Patty Cuyler, currently living in Chicago, IL, was born in Long Beach, California, in 1954. She attended Princeton University in the early 1970s, where she studied music and Japanese history and language. Upon graduating, she donned a backpack and spent a year traveling around the globe alone, collecting instrumental recordings and absorbing the sights and sounds in Turkey, Iran, Afghanistan, Nepal, Burma, India, and other countries on the old Silk Road. A versatile instrumentalist from an early age, Patty stopped singing publicly for nearly two full decades after, in the 6th grade, her classmates made fun of her for being too loud. Now she makes a profession out of singing loudly in many different languages and styles.
In 1995, Patty moved to central Vermont from New Jersey (where she had worked for as a part-time musician and full-time administrator at a Waldorf school) to join Larry Gordon’s work with Village Harmony and Northern Harmony. She has lived in Chicago since 2011 but continues to co-direct the organization. Patty commutes to the east coast to direct our monthly choruses in Boston and Brooklyn.
A dynamic workshop leader, director and musician specializing in Bulgarian and Georgian singing and dance music, she has toured and taught with Larry in all but three of the contiguous states in the US as well as in Canada, the UK, Germany, Austria, the Netherlands, Italy, Croatia, Bulgaria and Georgia.
Patty has compiled and edited a massive library of transcriptions of traditional Georgian, Balkan and South African music, now available as book and CD/DVD collections through Northern Harmony Publishing Company and The Choral Imperative.
Q & A with Patty Cuyler
What do you feel that you gain from learning repertoire and singing styles from other parts of the world?
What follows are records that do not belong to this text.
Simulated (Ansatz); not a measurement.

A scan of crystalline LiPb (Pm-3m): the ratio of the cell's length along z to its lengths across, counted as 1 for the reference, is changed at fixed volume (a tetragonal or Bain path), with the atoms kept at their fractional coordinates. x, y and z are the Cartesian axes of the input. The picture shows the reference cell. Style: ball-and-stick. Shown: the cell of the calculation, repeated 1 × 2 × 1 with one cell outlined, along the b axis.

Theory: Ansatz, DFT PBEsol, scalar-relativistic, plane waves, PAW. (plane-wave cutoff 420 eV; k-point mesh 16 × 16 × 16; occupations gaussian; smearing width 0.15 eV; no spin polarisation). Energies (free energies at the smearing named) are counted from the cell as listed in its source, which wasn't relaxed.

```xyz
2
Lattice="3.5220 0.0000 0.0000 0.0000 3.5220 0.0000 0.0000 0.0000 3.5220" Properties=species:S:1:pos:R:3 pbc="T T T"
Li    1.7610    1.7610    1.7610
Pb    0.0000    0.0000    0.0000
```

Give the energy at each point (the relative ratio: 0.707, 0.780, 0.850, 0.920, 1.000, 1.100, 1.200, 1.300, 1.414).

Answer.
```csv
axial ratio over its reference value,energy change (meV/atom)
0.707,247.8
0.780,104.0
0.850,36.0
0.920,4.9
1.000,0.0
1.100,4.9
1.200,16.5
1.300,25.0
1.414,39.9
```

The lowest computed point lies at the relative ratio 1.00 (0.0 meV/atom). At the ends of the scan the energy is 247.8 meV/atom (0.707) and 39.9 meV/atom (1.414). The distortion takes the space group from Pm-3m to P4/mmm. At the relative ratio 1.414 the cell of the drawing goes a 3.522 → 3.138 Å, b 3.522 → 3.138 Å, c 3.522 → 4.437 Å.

“My aim as teacher/singer of world polyphony is perhaps to present and accept challenges outside our up-to-that-point realm of experience. And the effect of this is, likewise, to broaden our world view. I don’t mean just cultural, but universal, spiritual. All those elements necessary to successfully replicating a folk song from a culture outside our own–emulating pronunciation, body stance, cadence, vocal quality — can only come successfully if it comes from a point of open-ness deep inside the singer…
This opening up can create a fabulous empathy among the singers–‘life-changing experience’ is the phrase I hear from past participants of all ages, over and over again. And that empathy in the immediate group tends to extend to the culture from which tradition we are singing. People become eager to hear stories about the music, to place the song in the stream of ancestors from that culture, to play the role of being there.
Surely just a few anecdotes does not make for really ‘understanding’ another country’s history and legends and idiosyncracies and landscape, but time and again people say that learning to sing and perform with our ideal toward approximation / replication has enabled them to better understand that country.
And, when we learn the music in that country … our own empathy is recognized and reflected back by our audiences and hosts… The open, unsheltered voice is a pathway to and from the soul.”